Podium with notes and speaker

by Dr. Tasha Davis

When I began my sabbatical last fall, I could never have imagined I would be returning to a virtual classroom. The levels of anxiety we’re all now experiencing highlight the importance of addressing the anxiety-inducing elements of our classroom environments over which we have some control.

Last fall I asked ACC faculty to respond to a short questionnaire on communication anxiety and apprehension in the college classroom. Your responses were helpful in framing my research. Now, along with my Communication Studies colleagues, I hope to continue this work by creating and offering professional development opportunities for ACC faculty and staff based on these research outcomes.

Survey responses revealed two common misconceptions about communication apprehension (CA) in our classrooms.

Students experiencing a high level of communication apprehension will often request an alternative assignment. 

The reality is, the student most likely to approach you to request an alternative assignment is not experiencing a high level of communication apprehension. 

A reasonable level of nervousness while speaking in front of a group is normal, and many students have simply not developed the coping skills to deal with moderate levels of anxiety. Most students can benefit from skills training rather than alternative assignments like writing a paper or speaking without an audience. 

There are important distinctions, however, between what can be classified as a normal response to an oral speaking opportunity and a high level of apprehension. As one respondent asked:

“Because most people have a fear of public speaking, I perhaps conflate significant anxiety or communication apprehension with the everyday fear of speaking in public that the average person experiences anyway (is there a difference?)”

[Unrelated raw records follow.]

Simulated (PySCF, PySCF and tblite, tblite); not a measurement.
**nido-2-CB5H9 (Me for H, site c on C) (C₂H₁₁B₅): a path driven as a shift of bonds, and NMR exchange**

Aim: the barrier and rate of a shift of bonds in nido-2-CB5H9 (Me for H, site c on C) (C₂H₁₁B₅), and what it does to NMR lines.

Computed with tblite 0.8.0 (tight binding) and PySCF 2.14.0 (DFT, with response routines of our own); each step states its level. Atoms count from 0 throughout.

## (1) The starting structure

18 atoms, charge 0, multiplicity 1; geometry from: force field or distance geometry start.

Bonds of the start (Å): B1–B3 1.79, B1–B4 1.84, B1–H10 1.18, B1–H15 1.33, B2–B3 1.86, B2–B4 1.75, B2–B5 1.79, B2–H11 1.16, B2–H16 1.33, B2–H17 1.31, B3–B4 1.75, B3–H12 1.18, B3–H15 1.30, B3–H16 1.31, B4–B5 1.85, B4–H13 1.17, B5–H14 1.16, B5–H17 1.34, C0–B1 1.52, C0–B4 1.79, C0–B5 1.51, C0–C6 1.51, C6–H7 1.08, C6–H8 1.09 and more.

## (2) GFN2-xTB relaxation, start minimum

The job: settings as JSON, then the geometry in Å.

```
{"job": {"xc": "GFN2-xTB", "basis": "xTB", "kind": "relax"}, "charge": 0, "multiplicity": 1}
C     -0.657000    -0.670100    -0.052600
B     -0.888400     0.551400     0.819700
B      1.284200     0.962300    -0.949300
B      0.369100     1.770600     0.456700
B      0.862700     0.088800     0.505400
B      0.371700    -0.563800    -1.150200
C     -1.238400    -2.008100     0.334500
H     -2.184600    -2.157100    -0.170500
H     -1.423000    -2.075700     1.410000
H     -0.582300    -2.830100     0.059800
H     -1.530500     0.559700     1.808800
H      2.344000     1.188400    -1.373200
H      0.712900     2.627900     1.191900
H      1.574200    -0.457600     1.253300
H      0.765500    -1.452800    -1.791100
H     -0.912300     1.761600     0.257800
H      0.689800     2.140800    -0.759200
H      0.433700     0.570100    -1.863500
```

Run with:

The simple answer is, yes. 

Experiencing a moderate level of nervousness can be uncomfortable; but it is when a similar level of anxiety is felt when participating in group work or speaking one-on-one with an instructor that the issue moves beyond a case of stage fright to what is most likely a debilitating level of communication apprehension. 

Communication apprehension is a real issue for our students. In fact, research suggests it is unlikely you will face a class or section in which you do not have at least one student experiencing high communication apprehension. These are the students my sabbatical work aimed to reach. Because the high CA student will often choose not to disclose their need for assistance, it is crucial for instructors to not only learn to identify behaviors indicative of high CA, but also to ensure we create a curriculum that is responsive to students’ needs. This leads to the second misconception. 

Offering written assignments or other alternatives in lieu of speaking in front of a group will help students with high CA feel more comfortable in the classroom.

When confronted with communication anxiety in the college classroom, efforts to help often look like this:

“I may have the students present the information to me one-on-one as opposed to having them present in a group or to the entire class.”

“All students may choose to give their presentation in my office hours instead of in front of the class, if they choose.”

“The student wrote a paper instead.”

Creating alternative assignments that eliminate the oral speaking component will make it harder to ultimately treat anxiety by delaying dealing with the underlying problem. Thus, the harder it will be for a student when they leave our classrooms for much less friendly speaking environments. 

A much better approach was offered by one respondent who stated:

“…This [alternative assignment] is only offered after a discussion of their concerns with me and a collaborative problem-solving session or two. My goal is to help them build their self-efficacy for presenting so we work on skills and anxiety management throughout the semester.”

Understandably, such an approach is more easily said than done. I am hopeful my work will open the door for conversations about CA, and the importance of offering the same learning experiences to all students, regardless of their individual level of anxiety or apprehension.

There is no evidence that suggests high CA students cannot deliver effective presentations. Therefore, the solution lies in creating alternatives (not accommodations) that best fit students’ individual circumstances while maintaining rigor and remaining consistent with learning outcomes and objectives. 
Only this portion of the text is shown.